Transaction Notes of Interest

 

    Our partnership with Penn Liberty Bank is consistent with our strategic growth plans in southeastern Pennsylvania and will meaningfully add to our office network. Following the merger, our Customers will have access to 70 offices in Delaware and Pennsylvania.

 

    Upon completion of the merger, Patrick Ward, Chairman and CEO of Penn Liberty Bank will join the WSFS Financial Corporation Board of Directors and assume the role of Executive Vice President and Pennsylvania Market President. Brian Zwaan, President, Chief Operating Officer and Chief Lending Officer of Penn Liberty Bank will also join the WSFS Senior Management team as Senior Vice President, Pennsylvania Commercial Banking. Both will provide great leadership for our Pennsylvania expansion plans.

 

    Transactions like this often have overlapping positions and there will be some displacements. All Human Capital decisions will be communicated by the end of Q1, 2016. Everyone will be given opportunities throughout our locations, as well as at other offices and divisions. For those ultimately displaced, WSFS Bank will work closely with those individuals; severance and outplacement assistance will be provided.

Timing and Approvals

 

    The transaction is subject to normal conditions and approvals including regulatory approvals.

 

    The transaction will likely close in the 3rd Quarter, 2016.

 

    We’ll be working together over that period to further cultivate our partnership and mutually forge the path ahead.

Why is this good?

 

    Penn Liberty Bank brings a seasoned team of commercial bankers who have been working together providing community banking services in the Greater Philadelphia area for over the past two decades. They will also help strengthen our network and add important relationships to our banking franchise.

 

    Following the merger, WSFS will have 24 locations in the demographically strong and concentrated Delaware, Chester and Montgomery Counties.

 

    We share a culture of commitment to our Customers, Communities, and Associates.

 

    We will enrich our human capital, by bringing more talent into our organization.

 

    WSFS is stronger than ever and we continue to grow, create jobs and invest in our communities. We expand our presence as one of the only remaining independent super-community banking organizations left in the rapidly consolidating southeastern Pennsylvania market.

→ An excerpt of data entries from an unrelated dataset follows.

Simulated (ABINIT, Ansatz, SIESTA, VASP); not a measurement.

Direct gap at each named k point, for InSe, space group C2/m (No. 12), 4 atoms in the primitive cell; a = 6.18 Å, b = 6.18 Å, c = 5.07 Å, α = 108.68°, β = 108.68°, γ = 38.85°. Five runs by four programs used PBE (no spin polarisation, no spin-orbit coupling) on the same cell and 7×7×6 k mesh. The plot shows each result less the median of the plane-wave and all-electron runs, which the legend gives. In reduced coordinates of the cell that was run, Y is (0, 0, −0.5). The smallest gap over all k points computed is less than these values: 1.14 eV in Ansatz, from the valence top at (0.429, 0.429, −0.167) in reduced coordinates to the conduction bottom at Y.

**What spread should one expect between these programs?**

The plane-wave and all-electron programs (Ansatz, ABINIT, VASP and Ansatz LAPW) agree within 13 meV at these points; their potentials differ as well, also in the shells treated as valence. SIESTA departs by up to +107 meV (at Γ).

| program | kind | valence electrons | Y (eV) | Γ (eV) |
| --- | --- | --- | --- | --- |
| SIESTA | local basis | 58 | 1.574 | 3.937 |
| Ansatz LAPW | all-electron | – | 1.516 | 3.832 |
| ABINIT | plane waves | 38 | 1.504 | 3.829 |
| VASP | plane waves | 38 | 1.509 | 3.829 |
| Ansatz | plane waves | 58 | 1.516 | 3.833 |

Integration of Penn Liberty Bank

 

    We will work together for a smooth integration. Given the fact that we have done this before successfully, we are confident it will be a seamless process, but we will need your patience and assistance to make sure it is done well.

FOR INTERNAL USE ONLY

Forward-Looking Statement Disclaimer

This communication contains estimates, predictions, opinions, projections and other “forward-looking statements” as that phrase is defined in the Private Securities Litigation Reform Act of 1995. Such statements include, without limitation, references to WSFS’ predictions or expectations of future business or financial performance as well as WSFS’ goals and objectives for future operations, financial and business trends, business prospects, and management’s outlook or expectations for earnings, revenues, expenses, capital levels, liquidity levels, asset quality or other future financial or business performance, strategies or expectations. Forward-looking statements are typically identified by words such as “believe,” “expect,” “anticipate,” “intend,” “target,” “estimate,” “continue,” “positions,” “prospects” or “potential,” by future conditional verbs such as “will,” “would,” “should,” “could” or “may”, or by variations of such words or by similar expressions. Such forward-looking statements are based on various assumptions (some of which may be beyond the WSFS’ control) and are subject to risks and uncertainties (which change over time) and other factors which could cause actual results to differ materially from those currently anticipated.

In addition to factors previously disclosed in WSFS’ reports filed with the U.S. Securities and Exchange Commission (the “SEC”) and those identified elsewhere in this document, the following factors among others, could cause actual results to differ materially from forward-looking statements or historical performance: ability to obtain regulatory approvals and meet other closing conditions to the merger, including approval by Penn Liberty shareholders on the expected terms and schedule; delay in closing the merger; difficulties and delays in integrating the Penn Liberty business or fully realizing cost savings and other benefits of the merger; business disruption following the merger; changes in asset quality and credit risk; the inability to sustain revenue and earnings growth; changes in interest rates and capital markets; inflation; customer acceptance of WSFS products and services; customer borrowing, repayment, investment and deposit practices; customer disintermediation; the introduction, withdrawal, success and timing of business initiatives; competitive conditions; the inability to realize cost savings or revenues or to implement integration plans and other consequences associated with mergers, acquisitions and divestitures; economic conditions; and the impact, extent and timing of technological changes, capital management activities, and other actions of the Federal Reserve Board and legislative and regulatory actions and reforms.

Annualized, pro forma, projected and estimated numbers are used for illustrative purpose only, are not forecasts and may not reflect actual results.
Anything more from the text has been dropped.